Repeated rows and deadlocks between cabinet and the elected assembly have led to successive government reshuffles and dissolutions of parliament, hampering much needed economic reforms. 

The finance ministry based its 2021/2022 proposed budget on an oil prices assumption of $45 per barrel and on a production of 2.4 million barrels per day, it said.

That compares with an average oil price of $30 per barrel underlying its budget for the year ending in March 2021, and translates into expectations of annual revenues of 10.9 billion dinars in the next fiscal year, a 45.6% increase.

Kuwait plans to boost spending by 6.9% in the coming fiscal year.

Reforms in a country whose citizens are accustomed to a cradle-to-grave welfare system have struggled to take off over the past few years, despite economic diversification plans in an era of lower oil prices.

State salaries and subsidies are expected to account for over 70% of the total budget in the next fiscal year.
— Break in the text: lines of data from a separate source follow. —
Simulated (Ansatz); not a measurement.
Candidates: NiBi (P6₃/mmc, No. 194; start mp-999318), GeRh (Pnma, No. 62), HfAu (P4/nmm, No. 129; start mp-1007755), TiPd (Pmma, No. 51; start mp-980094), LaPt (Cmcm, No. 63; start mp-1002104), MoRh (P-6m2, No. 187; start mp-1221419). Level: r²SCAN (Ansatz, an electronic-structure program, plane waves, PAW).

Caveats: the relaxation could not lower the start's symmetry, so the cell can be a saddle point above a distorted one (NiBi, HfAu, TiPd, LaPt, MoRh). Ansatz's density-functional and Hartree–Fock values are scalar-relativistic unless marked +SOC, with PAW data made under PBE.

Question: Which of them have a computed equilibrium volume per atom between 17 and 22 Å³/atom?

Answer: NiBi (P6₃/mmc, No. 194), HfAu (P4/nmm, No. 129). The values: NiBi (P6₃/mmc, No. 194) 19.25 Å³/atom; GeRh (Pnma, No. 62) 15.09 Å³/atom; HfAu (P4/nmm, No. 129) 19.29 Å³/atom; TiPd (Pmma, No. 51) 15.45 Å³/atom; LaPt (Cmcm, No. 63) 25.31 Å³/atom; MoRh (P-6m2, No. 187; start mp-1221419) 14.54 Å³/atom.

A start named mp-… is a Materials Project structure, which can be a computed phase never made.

Moody's downgraded Kuwait's rating last year, citing higher liquidity risks and weaker governance and institutional strength, after a deadlock over funding strategy meant Kuwait has been unable to pass a new debt law allowing it to issue international debt to cover its large deficit.  

"We look forward to more cooperation and collaboration with Kuwait’s Parliament to introduce and amend more laws that will benefit and improve our fiscal framework, and to empower Kuwait’s economy," the finance ministry said on Monday.